Synchro is a world leader in 4D / 5D modelling software. Please post any thoughts on Synchro that you may have.


Stephan Jones
User offline. Last seen 6 years 16 weeks ago. Offline
Joined: 25 May 2011
Posts: 5

Synchro was developed not purely for 4D visualisation, rather 4D was always one leg of a 3 legged stool; 4D was no more important that the other 2 legs (collaborative top-down/bottom-up planning and management of risk) and this is largely born out by its impact on the delivery of projects. Software is undoubtedly driven by the customers it serves and as such it is and remains predominantly used for the aquisition of new business rather than the downstream delivery of projects for which it was designed.

Synchro (or START as it was originally named) was born out of the MidCity Place project which also was the foundation of the DTI report "Rethinking Construction". That report exposed a number of weaknesses in the construction process that some may still identify with and solutions for which were designed into the Synchro product. So for anyone who has invested in a licence you might like to know what you actually have bought and what it could actually do for you.

  • Collaborative planning - (excluding issues relating to the availability of design information) Development of schedules especially those falling into the early "level" categorisation are described as top-down; projects are split into phases and locations (or vice versa) and high level tasks represent the distinct tasks required to deliver projects within those defined phases/locations. All good so far. As information is distilled perhaps as a result of improved design information those top-down schedules can increase in detail. At a certain juncture packages of work will be 'let' to sub-contractors which is where the issues start to creep in. Sub-contractor schedules merged into main contractor schedules represents bottom-up planning if coordinated and managed by processes then a happy marriage can exist that avoids the pitfalls that are described below:  
  1. Sub-contractors are often given little or no visibility of the tasks they are dependent on, or that will be dependent on them.
  2. They are often not given and asked to respond to a set flow of work.
  3. Their schedules are often not 'fed in' to the main contractors schedule
  4. There is a lack of visibility fom which they are able to respond to change
  5. Impact of change is poorly recognised due to the lack of integration
  6. Risk is inherently built into tasks (impact of which described later).  

Synchro has the framework to enable effective top-down bottom-up scheduling. It also offers 'supply chain perpetuation' allowing through permissions for the control and ongoing definition of tasks to be ceeded from main contractor to sub-contractor to sub sub-contractor etc etc. This methodology addresses many of the issues highlighted. Visibility exists as they can view all project tasks or sub groups of tasks at all times; flow of work is inherited and forms their boundaries for delivery; schedules remain integrated but always flexible to encourage the registration of intent or change on a real-time basis; risk is negated as an integrated schedule that is owned by, contributed to and always up to date is far easier to buy into and can be deemed potentially more relibale (it also exposes when and why unreliability occurs which can itself be fed back into the loop).

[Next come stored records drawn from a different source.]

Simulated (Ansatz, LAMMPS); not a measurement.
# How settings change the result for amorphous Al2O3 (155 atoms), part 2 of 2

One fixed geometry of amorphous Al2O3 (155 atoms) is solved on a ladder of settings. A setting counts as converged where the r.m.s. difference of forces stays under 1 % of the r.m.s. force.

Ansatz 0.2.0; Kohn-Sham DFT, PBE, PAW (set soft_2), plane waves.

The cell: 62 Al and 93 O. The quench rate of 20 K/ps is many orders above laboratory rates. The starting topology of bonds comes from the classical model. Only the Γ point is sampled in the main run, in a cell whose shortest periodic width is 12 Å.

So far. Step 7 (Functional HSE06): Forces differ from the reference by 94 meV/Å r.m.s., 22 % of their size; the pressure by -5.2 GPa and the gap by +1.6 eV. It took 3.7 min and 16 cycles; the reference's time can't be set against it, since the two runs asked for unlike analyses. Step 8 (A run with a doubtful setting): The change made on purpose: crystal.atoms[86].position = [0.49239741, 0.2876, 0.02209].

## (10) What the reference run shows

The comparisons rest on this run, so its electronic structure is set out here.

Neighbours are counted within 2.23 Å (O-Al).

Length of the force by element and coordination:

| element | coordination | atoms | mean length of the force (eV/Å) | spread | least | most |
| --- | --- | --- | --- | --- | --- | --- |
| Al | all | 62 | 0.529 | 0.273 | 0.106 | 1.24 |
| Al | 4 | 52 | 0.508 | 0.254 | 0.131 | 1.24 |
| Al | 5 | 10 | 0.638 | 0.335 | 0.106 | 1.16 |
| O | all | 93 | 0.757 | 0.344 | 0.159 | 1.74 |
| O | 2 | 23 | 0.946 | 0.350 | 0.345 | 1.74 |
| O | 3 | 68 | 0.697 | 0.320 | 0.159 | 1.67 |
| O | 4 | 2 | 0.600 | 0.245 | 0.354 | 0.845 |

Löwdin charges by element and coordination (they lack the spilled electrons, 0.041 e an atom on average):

  • Management of Risk - Risk management in Synchro follows the "Critical chain" methodology. Risk is a touchy subject in construction; It is introduced at all levels of scheduling from the first to the last to the point that virtually all construction programmes can be characterised as "planning to fail". Is this bad? not really, few would disagree that having an "up-side" is far better than having a "down-side"; yet even with the most risk loaded schedules, failure is all to often knocking at the door. Why? simple really, if you plan for risks to occur your schedule represents the late availability of space and start of successive tasks; if no risk materialises in the delivery of a task then do sub-contractors sit around waiting days for a new work area to become available, or do they re-assign their workforce to another task that could be started but was not planned to do so? My experience is they move onto a new task (they want to get 100% utilisation of their workforce and quite rightly so). The inevitable consequence of what might at first glance be a positive change is that the impact is not fully accounted for (lack of integrated schedules); work flows become disrupted (out of sequence) and the positive quickly turns into a negative. So what are these built-in risks predicated on?
  1. Lack of visibility (who, what, where and when are other trades working).
  2. Lack of integrated schedule and up to date schedule offering reliable expectations.
  3. Lack of management control.

Once again, Synchro was always designed to address and overcome these issues. The mantra "schedule tasks and manage risk" used to be firmly central to the sales argument. Referring back to the 3 legs of the stool it is clear that without a collaborative approach to planning and the universal interpretability of 4D risk management will remain an elusive persuit.

In conclusion. "Rethinking construction" was all about the potential to introduce Automotive thinking into the construction industry; practices like "Just in Time" (JIT), centralised material handling and many more rely largely on there being a reliable schedule of work and reliable schedules rely largely on the previous messages.

So if you think the stool you are sat on feels a little wobbly then perhaps you need to fit the other two legs; you'll feel more secure and your share price may well reflect it!.

Lastly, there is progress in the world of 4D (which if you are reading this is probably because you use Synchro for '4D visualisation'. I use the term '4D visualisation' advisedly in lieu of '4D Simulation' as Synchro is not a construction calculator, it merely facilitates the association of 3D to tasks. 'Simulation' defined as “The construction of a mathematical model for some process, situation, etc, in order to estimate its characteristics or solve problems about it probabilistically in terms of the model”  will be the real game changer able to resolve schedules from the mere existence of 3D at the press of a button along with the required BOM/BOQ's, budgets, exports to planning systems and the ubiquitous 4D visualisation.